EleutherAI / lm-evaluation-harness

A framework for few-shot evaluation of language models.
https://www.eleuther.ai
MIT License
6.9k stars 1.84k forks source link

using "A:" replace "A: " #1043

Closed milliemaoo closed 11 months ago

milliemaoo commented 11 months ago

When I worked with the T5 series model (non-instruction tuned) on the Bigbench (e.g., sports_understanding), I noticed the generation is sensitive to space character in the output_prefix.

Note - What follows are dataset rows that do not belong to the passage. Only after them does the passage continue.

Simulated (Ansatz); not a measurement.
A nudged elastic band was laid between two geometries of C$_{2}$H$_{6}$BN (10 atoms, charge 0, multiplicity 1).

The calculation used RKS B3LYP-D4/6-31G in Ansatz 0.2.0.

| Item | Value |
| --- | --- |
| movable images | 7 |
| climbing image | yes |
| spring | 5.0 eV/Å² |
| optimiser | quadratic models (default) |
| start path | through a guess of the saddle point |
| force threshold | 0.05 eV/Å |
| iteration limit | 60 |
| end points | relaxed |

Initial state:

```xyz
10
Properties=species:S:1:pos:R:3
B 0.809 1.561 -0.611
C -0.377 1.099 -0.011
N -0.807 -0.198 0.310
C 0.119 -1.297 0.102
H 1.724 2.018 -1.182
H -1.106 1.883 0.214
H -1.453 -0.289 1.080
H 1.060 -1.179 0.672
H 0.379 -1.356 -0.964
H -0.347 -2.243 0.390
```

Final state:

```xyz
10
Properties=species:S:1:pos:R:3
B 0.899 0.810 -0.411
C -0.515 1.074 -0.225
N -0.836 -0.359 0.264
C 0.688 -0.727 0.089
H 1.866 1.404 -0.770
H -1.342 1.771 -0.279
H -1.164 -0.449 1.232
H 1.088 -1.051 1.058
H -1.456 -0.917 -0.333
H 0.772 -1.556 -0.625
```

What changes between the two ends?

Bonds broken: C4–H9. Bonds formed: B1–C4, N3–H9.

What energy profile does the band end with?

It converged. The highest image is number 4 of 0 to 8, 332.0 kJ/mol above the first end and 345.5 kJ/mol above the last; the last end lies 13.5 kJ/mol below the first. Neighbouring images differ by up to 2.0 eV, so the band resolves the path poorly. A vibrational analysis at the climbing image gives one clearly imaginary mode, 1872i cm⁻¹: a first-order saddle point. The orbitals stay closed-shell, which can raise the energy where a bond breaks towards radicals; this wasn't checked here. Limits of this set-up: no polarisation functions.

For instance, when using the input 'Determine whether an artificially constructed sentence relating to sports is plausible or not.\n\nQ: Is the following sentence plausible? "Bam Adebayo scored a reverse layup in the Western Conference Finals."\nA: yes (...omit) Q: Is the following sentence plausible? "Emmanuel Sanders got a base hit."\nA:', the model generates the correct response. However, altering the output prefix from "A:" to "A: " results in incomplete outputs like "ye".

I’m not sure why this occurs, but I wanted to share this observation. Feel free to correct me if I miss anything.

StellaAthena commented 11 months ago

You're not missing anything at all :) This is a very common and unfortunate problem with evaluating models, especially ones that aren't instruction-finetuned.